10/10
Be Yourself
8 December 2023
Bill Cosby wrote and directed a concert film that provided enough material to launch his most successful sitcom. The stage features Cosby, a chair, a microphone, and nothing else. He is caught on film in a Canadian concert, and sometimes acknowledges the audience. While Cosby is alone on the stage, but he populates his routine with more characters than a David Lean film, all of them memorable. He opens with perhaps the funniest anti-drug and anti-alcohol rant ever done, more effective than the ads on airwaves today. He visits his dentist. He and his wife decide to have children, producing four daughters and a son. He covers childbirth, raising these "brain damaged" children, and his parents' reactions. He closes with a riff on living with his own parents, perhaps the funniest twenty minutes ever filmed at a live concert. Unless you are a toothless test tube orphan virgin, you will find something to associate with during the film, and this is why "Bill Cosby: Himself" is my all-time favorite comedy concert film. Cosby does not tell us how difficult it is to be rich, how tough kicking addictive narcotics is, or how to make up stupid nursery rhymes using profanity. He simply spins his tales, and the audience and viewer is able to find the humor in the universal themes.

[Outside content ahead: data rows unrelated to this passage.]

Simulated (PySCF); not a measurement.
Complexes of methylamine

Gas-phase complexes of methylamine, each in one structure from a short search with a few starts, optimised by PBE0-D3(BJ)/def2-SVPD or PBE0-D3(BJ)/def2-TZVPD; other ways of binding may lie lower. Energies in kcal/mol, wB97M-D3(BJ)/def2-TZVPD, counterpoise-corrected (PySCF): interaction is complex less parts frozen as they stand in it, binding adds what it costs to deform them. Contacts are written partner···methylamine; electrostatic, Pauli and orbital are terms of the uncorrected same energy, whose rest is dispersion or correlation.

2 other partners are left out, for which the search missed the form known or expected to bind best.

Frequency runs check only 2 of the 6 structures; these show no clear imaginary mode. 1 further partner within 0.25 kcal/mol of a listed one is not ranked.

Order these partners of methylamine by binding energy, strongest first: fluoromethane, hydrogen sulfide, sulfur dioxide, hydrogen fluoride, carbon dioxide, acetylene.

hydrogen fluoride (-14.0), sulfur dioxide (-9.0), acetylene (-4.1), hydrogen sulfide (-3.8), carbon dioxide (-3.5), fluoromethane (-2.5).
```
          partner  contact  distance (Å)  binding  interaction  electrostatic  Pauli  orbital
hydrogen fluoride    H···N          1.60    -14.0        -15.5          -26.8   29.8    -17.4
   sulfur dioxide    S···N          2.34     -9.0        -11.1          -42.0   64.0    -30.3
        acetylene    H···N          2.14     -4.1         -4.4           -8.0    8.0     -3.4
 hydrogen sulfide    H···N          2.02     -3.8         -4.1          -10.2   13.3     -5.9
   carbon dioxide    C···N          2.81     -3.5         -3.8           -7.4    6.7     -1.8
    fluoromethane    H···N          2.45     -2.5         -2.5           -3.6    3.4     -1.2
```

When I watched this decades ago, I had two sons, ages three and seven, and I sympathized with everything that goes into being a father. I have one sister and two brothers, and sympathized with everything that went into being a bratty sibling. I have been to the dentist, I have been out having fun on the weekend "because I deserved it," and dragging back into work, happy to be alive. Bill Cosby knows his audience is full of average people, and vividly illustrates his routine using "characters" we all know. A reviewer once said "The Cos proves himself a master storyteller and a hilarious comic." He is much more than that. In the intervening forty years since this film was released, his only son was brutally murdered and he committed horrific assaults that permanently damaged his reputation, turning him from beloved to one of the most reviled people in the country. I had watched this film many times before the proven allegations serviced, but I'll never watch it again. I hate that I have to put a disclaimer on a film I loved so much, but here it is.